Can't list 1 directory in bucket so sync doesn't work properly

What is the problem you are having with rclone?

We use sync to backup objects from ceph to minio but I noticed that a bucket with over 1 million objects in ceph only had 40 thousand in minio. On investigation I found that one folder wasn't being synced.

The direcotry uploads/app contains several sub directories 2013 to 2021 but the output of this command shows nothing (this is the folder that's not being synced)

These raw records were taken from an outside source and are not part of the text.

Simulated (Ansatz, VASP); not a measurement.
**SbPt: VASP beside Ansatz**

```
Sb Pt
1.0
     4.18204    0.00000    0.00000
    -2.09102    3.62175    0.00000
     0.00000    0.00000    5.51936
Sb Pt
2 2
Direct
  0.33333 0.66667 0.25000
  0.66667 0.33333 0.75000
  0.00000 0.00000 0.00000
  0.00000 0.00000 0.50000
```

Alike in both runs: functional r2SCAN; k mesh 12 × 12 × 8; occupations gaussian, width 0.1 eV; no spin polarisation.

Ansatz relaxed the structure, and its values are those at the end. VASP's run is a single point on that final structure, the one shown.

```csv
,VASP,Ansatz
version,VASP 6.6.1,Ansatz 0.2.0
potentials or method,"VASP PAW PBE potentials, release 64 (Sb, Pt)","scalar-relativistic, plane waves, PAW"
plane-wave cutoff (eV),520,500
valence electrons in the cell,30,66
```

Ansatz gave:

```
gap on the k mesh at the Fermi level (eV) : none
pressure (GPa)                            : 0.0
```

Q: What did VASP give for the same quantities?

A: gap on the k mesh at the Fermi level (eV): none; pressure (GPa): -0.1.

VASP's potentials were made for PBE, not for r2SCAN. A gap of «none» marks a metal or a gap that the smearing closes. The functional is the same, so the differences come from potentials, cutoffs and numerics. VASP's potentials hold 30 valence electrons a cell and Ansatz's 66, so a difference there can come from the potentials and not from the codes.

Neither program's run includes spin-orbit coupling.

rclone lsd backup-rgw-wilxite:shine-oms/uploads/app/

Strangely though if we use this command it returns all of the files in the sub directories

rclone ls backup-rgw-wilxite:shine-oms/uploads/app/

To test further I copied a file to this directory

rclone copy hello.txt backup-rgw-wilxite:shine-oms/uploads/app/

and then tried to list it but got empty output

rclone ls backup-rgw-wilxite:shine-oms/uploads/app/hello.txt

I was able to list it with s3cmd using the same credentials

[root@rook-ceph-tools-6759cb4bd6-68hzp /]# s3cmd ls --no-ssl --host=${AWS_HOST} --host-bucket= s3://shine-oms/uploads/app/hello.txt
2021-12-27 21:28           12  s3://shine-oms/uploads/app/hello.txt

Although I also can't list the directory in s3cmd

[root@rook-ceph-tools-6759cb4bd6-68hzp /]# s3cmd ls --no-ssl --host=${AWS_HOST} --host-bucket= s3://shine-oms/uploads/app/         
2019-11-01 16:57            0  s3://shine-oms/uploads/app/

I realise that this means the problem is with the ceph bucket and not rclone but I have run out of ideas to try and fix. I tried this in ceph to fix indexes but although it completed successfully it didn't resolve the problem

radosgw-admin bucket check --check-objects --fix --bucket=shine-oms --debug_rgw=10

Before I ran this command in ceph I did a sync with each of the sub directories to minio to make sure we wouldn't loose and data and this worked fine

rclone sync --use-mmap --checkers 128 --transfers 24 -P backup-rgw-tango:shine-oms/uploads/app/2013 minio-tango:shine-oms/uploads/app/2013

What is your rclone version (output from rclone version)

rclone v1.55.1-DEV

  • os/type: linux
  • os/arch: amd64
  • go/version: go1.14.12
  • go/linking: dynamic
  • go/tags: none

Which cloud storage system are you using? (eg Google Drive)

Ceph & Minio

The command you were trying to run (eg rclone copy /tmp remote:tmp)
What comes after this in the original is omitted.